This is an archive of the discontinued LLVM Phabricator instance.

DAGCombiner: check isZExtFree before doing combine
AbandonedPublic

Authored by escha on Jul 31 2016, 11:21 AM.

Details

Reviewers
arsenm
Summary

No in-tree effect as of now (as far as I know), but is logical, and allows me to do some certain combines that would otherwise infinite loop.

What the change does: doesn't convert zext(op(zext(X))) to op(zext(X))

Why: the larger op may be more expensive, and if the zext is free, there is no purpose to such a transform.

Really why: I want a combine in our GPU tree that shrinks (and zero extends the result of) large arithmetic operations, because smaller operations take fewer registers and are often faster as well. This will infinite loop if any combines occur on (zext (OP (x)) that result in making OP bigger again.

Diff Detail

Repository
rL LLVM

Event Timeline

escha updated this revision to Diff 66246.Jul 31 2016, 11:21 AM
escha retitled this revision from to DAGCombiner: check isZExtFree before doing combine.
escha updated this object.
escha added a reviewer: arsenm.
escha set the repository for this revision to rL LLVM.
escha added a subscriber: llvm-commits.
escha added a comment.Aug 1 2016, 12:02 PM

Closing for now; it looks like this can interfere with address mode folding (e.g. on x86_64 where 32->64 zext is free), even though it makes logical sense.

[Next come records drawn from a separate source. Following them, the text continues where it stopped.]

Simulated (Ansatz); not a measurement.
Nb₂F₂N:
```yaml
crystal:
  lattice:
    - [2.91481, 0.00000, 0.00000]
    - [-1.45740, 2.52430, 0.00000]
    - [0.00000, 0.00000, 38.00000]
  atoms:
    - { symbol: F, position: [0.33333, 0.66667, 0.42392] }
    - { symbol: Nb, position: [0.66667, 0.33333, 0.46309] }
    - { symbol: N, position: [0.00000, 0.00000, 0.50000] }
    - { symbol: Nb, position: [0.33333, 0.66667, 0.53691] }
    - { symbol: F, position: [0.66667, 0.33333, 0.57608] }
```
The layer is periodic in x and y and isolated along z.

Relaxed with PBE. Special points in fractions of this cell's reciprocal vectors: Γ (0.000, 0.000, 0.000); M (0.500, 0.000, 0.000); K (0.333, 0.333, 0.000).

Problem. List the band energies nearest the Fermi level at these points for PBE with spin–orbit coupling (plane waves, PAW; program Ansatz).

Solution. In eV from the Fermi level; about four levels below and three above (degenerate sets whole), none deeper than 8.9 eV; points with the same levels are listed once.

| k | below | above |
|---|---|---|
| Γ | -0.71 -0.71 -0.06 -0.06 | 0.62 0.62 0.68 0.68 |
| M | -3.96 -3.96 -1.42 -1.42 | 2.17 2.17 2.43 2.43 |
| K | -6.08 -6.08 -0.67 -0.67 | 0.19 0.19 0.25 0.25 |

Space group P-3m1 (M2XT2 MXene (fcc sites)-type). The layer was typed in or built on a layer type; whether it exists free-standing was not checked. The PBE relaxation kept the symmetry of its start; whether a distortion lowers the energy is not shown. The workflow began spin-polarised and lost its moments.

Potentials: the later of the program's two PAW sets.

escha abandoned this revision.Aug 1 2016, 12:02 PM
arsenm edited edge metadata.Aug 2 2016, 10:40 AM

AMDGPU wants this, it eliminates a 64-bit shift. This will make even more sense when i16 is added as a legal type for some subtargets

define void @foo(i64 addrspace(1)* %out, i16 %x) {

%zext0 = zext i16 %x to i32
%shl = shl i32 %zext0, 11
%zext1 = zext i32 %shl to i64
store i64 %zext1, i64 addrspace(1)* %out
ret void

}